This has been a crazy year. We moved from Southern California with big plans and schemes for success already in motion. I can't tell you how many times Susan and I have looked at each other with no idea how we were going to do it all. We go ahead anyway, wondering how things will work out. I've been told by one of the world's great explorers that this is the basis for any great adventure. If you already knew how everything would turn out - why would you ever leave home? The video posts and photos below will lead you through one of our busiest days in our busiest year...and hopefully show you why we love it all.
Video Post Monday Morning:
We've mowed down this field every year...to keep it cleaned up and to take a bit of loose hay for the horses. In the past few years I began to work a bit harder to understand how to make hay knowing that one day we'd be staying on and we'd need to feed our animals for the winter. Well, "one day" turned out to be Monday. And luckily, I got a lot of haying help from a young Island farmer, Adam King.

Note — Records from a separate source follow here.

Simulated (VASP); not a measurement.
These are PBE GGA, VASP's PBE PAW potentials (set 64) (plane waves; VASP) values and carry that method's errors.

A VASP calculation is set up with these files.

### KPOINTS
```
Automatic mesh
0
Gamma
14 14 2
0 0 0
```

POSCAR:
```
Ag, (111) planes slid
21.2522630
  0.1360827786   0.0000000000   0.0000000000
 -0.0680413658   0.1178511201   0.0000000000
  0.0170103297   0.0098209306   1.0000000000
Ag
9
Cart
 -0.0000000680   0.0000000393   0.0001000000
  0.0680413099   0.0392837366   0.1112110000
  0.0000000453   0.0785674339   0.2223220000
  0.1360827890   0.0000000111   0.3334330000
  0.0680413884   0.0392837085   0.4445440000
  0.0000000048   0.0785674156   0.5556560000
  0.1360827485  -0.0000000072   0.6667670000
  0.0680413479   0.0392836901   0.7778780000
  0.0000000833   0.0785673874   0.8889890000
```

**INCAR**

I met Adam because I heard he had an old square baler for sale. Square hay bales are relatively easy to store and use on a small farm like ours. Most farms have gone to the big round bales. But smaller works better for us. So I bought Adams' old Massey Ferguson baler and with it - I bought some help. Turns out Adam's uncle Doug knows these old machines about as well as anyone. So I asked for his help to get us ready to work. He came over on Thursday and had the old thing purring in a couple of hours. And I learned that a hay baler, like any boat, machine, or practically any singular noun in the Maritimes is a "she". After Doug finished his work, a fellow might rightly say, "Now that she's got the rust out of her, she'll run just as slick as anythin'!" If you aren't living in the Maritimes - please don't try this phrase at home.
Adam came over Saturday morning with his new John Deere tractor and a New Holland hay mower/conditioner. In about an hour, he'd mowed a bit more than 5 acres. The conditioner cracks the grass stems so the hay will dry faster. Then it's important to get the hay dry, baled and in the barn before it rains. Speed is a valuable asset and we were happy to hire some help.
Saturday afternoon I put our old wheel rake on the tractor and made nice fluffy windrows of hay. These would sit in the sun and wind and be turned again the following mid-day. Around here, keeping the Sabbath still keeps many folks from working on Sunday. I'm not of that tradition but I do make a point of not running machines on Sunday morning out of respect for my neighbors and to help keep the peace and quiet of a Sunday in the country. But by the time church was out on Sunday, I was hitched up and turning the hay to finish drying. And by Sunday afternoon, with clouds gathering and the forecast calling for showers, I knew I had to start baling and loading as fast as possible. We got a head start Sunday evening, but Monday would be the big day.
Baling on Monday Morning - Dark Skies and a Threat of Showers Push us On.
That's our new-old Massey Ferguson Model #10 in the field. After I had learned a few of the tricks of this old machine, I gave Susan a quick lesson and set her off on the windrows to finish the job. The baler missed a few now and then, but Susan did a great job and picked up all the hay. As the bales hit the ground, the rest of the crew loaded an old horse trailer and the Big Yellow Truck to pick them up from the field and deliver them to the barn. We unloaded the hay and bucked the bales up for stacking in the loft.
About now I should mention that we are grateful for a lot of help. Young strong backs are essential so we hired a couple of neighbor kids, Rachel and Logan, and we relied on the help and experience of our mature farming partners, Brian and Lorna, to load and stack in the barn. Their visiting friends, who had come up from the States on vacation pitched in too - working as hard as the rest of us to support the effort. Spencer proved to be the "strapping young son" every farm needs and our ten year old and his buddy came to the field to pick up bales too. Everyone shared the hard work and by 5:30 PM we had 500 bales in the barn. That should be enough for the horses and sheep to make it through the winter.
But we weren't done yet.
Lorna Shears Sheep in a Heap
Sheep Before...
Sheep After.
So the hay was baled, the sheep were shorn, Spencer delivered produce to Angela at the Sand Bar and Grill on Panmure Island and Susan even managed to dig some potatoes and sell some fresh salad greens to customers who came up the lane.
When the work was finally done for the day we had a lovely farm dinner with our friends, drank margaritas and danced to some good old rock and roll in the kitchen. We celebrated our harvest, hard work and good friends and then...we went to bed.
Good Night from Dunn Creek Farm.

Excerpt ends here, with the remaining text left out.